The resulting decomposition is parameterized by 3 Euler rotation angle parameters $(\theta, \phi, \lambda)$, and a phase parameter $\gamma$. The value of the parameters for an input unitary depends on the decomposition basis. Allowed bases and the resulting circuits are shown in the following table. Note that for the non-Euler bases (U3, U1X, RR), the ZYZ Euler parameters are used.

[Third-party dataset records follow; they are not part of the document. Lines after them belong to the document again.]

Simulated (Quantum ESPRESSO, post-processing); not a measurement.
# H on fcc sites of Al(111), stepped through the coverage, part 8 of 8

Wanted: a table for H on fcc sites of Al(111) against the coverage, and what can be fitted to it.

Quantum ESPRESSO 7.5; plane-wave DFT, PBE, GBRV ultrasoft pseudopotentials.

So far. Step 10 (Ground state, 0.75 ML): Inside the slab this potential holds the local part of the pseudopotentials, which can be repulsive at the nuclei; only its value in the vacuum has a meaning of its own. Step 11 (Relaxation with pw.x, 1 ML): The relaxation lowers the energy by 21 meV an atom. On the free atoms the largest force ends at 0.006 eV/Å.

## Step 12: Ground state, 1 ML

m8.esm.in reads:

| Basis | Euler Angle Basis | Decomposition Circuit |
| ------ | ------------------------------ | ------------------------------------------------------------------------------------------------------------------------ |
| ZYZ | $Z(\phi) Y(\theta) Z(\lambda)$ | $e^{i\gamma} R_Z(\phi).R_Y(\theta).R_Z(\lambda)$ |
| ZXZ | $Z(\phi) X(\theta) Z(\lambda)$ | $e^{i\gamma} R_Z(\phi).R_X(\theta).R_Z(\lambda)$ |
| XYX | $X(\phi) Y(\theta) X(\lambda)$ | $e^{i\gamma} R_X(\phi).R_Y(\theta).R_X(\lambda)$ |
| XZX | $X(\phi) Z(\theta) X(\lambda)$ | $e^{i\gamma} R_X(\phi).R_Z(\theta).R_X(\lambda)$ |
| U3 | $Z(\phi) Y(\theta) Z(\lambda)$ | $e^{i\gamma} U_3(\theta,\phi,\lambda)$ |
| U321 | $Z(\phi) Y(\theta) Z(\lambda)$ | $e^{i\gamma} U_3(\theta,\phi,\lambda)$ |
| U | $Z(\phi) Y(\theta) Z(\lambda)$ | $e^{i\gamma} U_3(\theta,\phi,\lambda)$ |
| PSX | $Z(\phi) Y(\theta) Z(\lambda)$ | $e^{i\gamma} U_1(\phi+\pi).R_X\left(\frac{\pi}{2}\right).$ $U_1(\theta+\pi).R_X\left(\frac{\pi}{2}\right).U_1(\lambda)$ |
| ZSX | $Z(\phi) Y(\theta) Z(\lambda)$ | $e^{i\gamma} R_Z(\phi+\pi).\sqrt{X}.$ $R_Z(\theta+\pi).\sqrt{X}.R_Z(\lambda)$ |
| ZSXX | $Z(\phi) Y(\theta) Z(\lambda)$ | $e^{i\gamma} R_Z(\phi+\pi).\sqrt{X}.R_Z(\theta+\pi).\sqrt{X}.R_Z(\lambda)$ or $e^{i\gamma} R_Z(\phi+\pi).X.R_Z(\lambda)$ |
| U1X | $Z(\phi) Y(\theta) Z(\lambda)$ | $e^{i\gamma} U_1(\phi+\pi).R_X\left(\frac{\pi}{2}\right).$ $U_1(\theta+\pi).R_X\left(\frac{\pi}{2}\right).U_1(\lambda)$ |
| RR | $Z(\phi) Y(\theta) Z(\lambda)$ | $e^{i\gamma} R\left(-\pi,\frac{\phi-\lambda+\pi}{2}\right).$ $R\left(\theta+\pi,\frac{\pi}{2}-\lambda\right)$ |
Initialize decomposer
Supported bases are: U, PSX, ZSXX, ZSX, U321, U3, U1X, RR, ZYZ, ZXZ, XYX, XZX.
**Parameters**
* **basis** ([*str*](https://docs.python.org/3/library/stdtypes.html#str "(in Python v3.12)")) the decomposition basis \[Default: U3]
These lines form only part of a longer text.